Form Names in Chinese

Postby Audi » Sat Mar 20, 2004 11:04 pm

Greetings all,

I have long been puzzled by this posture name and appreciate both the question and the proposed answers.

I have no sources to cite, but in looking at all the definitions of "pie1," I have wondered whether the unlerlying meaning is something like "falling away." This could fill out any of the solutions Louis and Jerry have already proposed.

The meaning "to cast" would come from focusing attention on the arc of the throw. The meaning "abandon" would come both from the idea of dropping out of action and moving away from the point of interest. The calligraphic stroke would result from the sense of a stroke that falls away from the center of the character in the direction of the general flow of writing. "Skim" would result from the intended arc of movement and the idea of separating something from its current location.

I wonder whether "pie shen" could also refer either to the fact that the right fist "falls away" from one's own body" or that it "rakes the opponent's body in a skimming action."
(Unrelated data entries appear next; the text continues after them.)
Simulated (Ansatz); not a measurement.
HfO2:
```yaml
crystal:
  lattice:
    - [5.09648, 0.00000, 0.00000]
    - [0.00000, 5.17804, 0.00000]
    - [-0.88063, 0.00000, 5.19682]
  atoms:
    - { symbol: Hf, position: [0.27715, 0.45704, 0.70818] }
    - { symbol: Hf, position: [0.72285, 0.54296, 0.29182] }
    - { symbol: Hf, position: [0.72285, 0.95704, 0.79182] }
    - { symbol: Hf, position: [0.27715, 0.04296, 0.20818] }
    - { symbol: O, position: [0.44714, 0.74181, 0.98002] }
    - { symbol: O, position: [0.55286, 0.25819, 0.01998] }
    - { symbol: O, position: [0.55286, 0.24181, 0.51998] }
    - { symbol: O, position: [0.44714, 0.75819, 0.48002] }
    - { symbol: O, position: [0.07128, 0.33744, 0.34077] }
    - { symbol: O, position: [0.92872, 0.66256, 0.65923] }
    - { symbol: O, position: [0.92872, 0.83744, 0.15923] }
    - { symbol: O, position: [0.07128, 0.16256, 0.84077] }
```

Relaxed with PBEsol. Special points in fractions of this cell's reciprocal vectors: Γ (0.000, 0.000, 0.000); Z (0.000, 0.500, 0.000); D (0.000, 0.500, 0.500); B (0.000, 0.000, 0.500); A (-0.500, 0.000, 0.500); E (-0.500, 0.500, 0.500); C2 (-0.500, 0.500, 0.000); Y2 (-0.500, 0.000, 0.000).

On second thought, "pie shen" might also refer to the "stationary" position of the arm and fist before the strike. "Pie shen" can be understood as specifying the type of "chui" ("fist action/punch") one is to perform; however, it could also be understood as a separate action that happens before the "chui." For the latter, "pie shen chui" could mean "form a 'pie stroke' across your body, and then punch." "Pie" signifies a downward curving stroke in the general direction of writing, which does recall the curve of the arm from the shoulder to the fist.

I personally do not like the idea of the upward movement of the fist as conjuring up the idea of the "pie stroke," since I believe such strokes always go diagonally downward, at least in Square and Running scripts. It could, however, probably fit the downward action as it drops to the right hip.

Take care,
Audi

[This message has been edited by Audi (edited 03-20-2004).]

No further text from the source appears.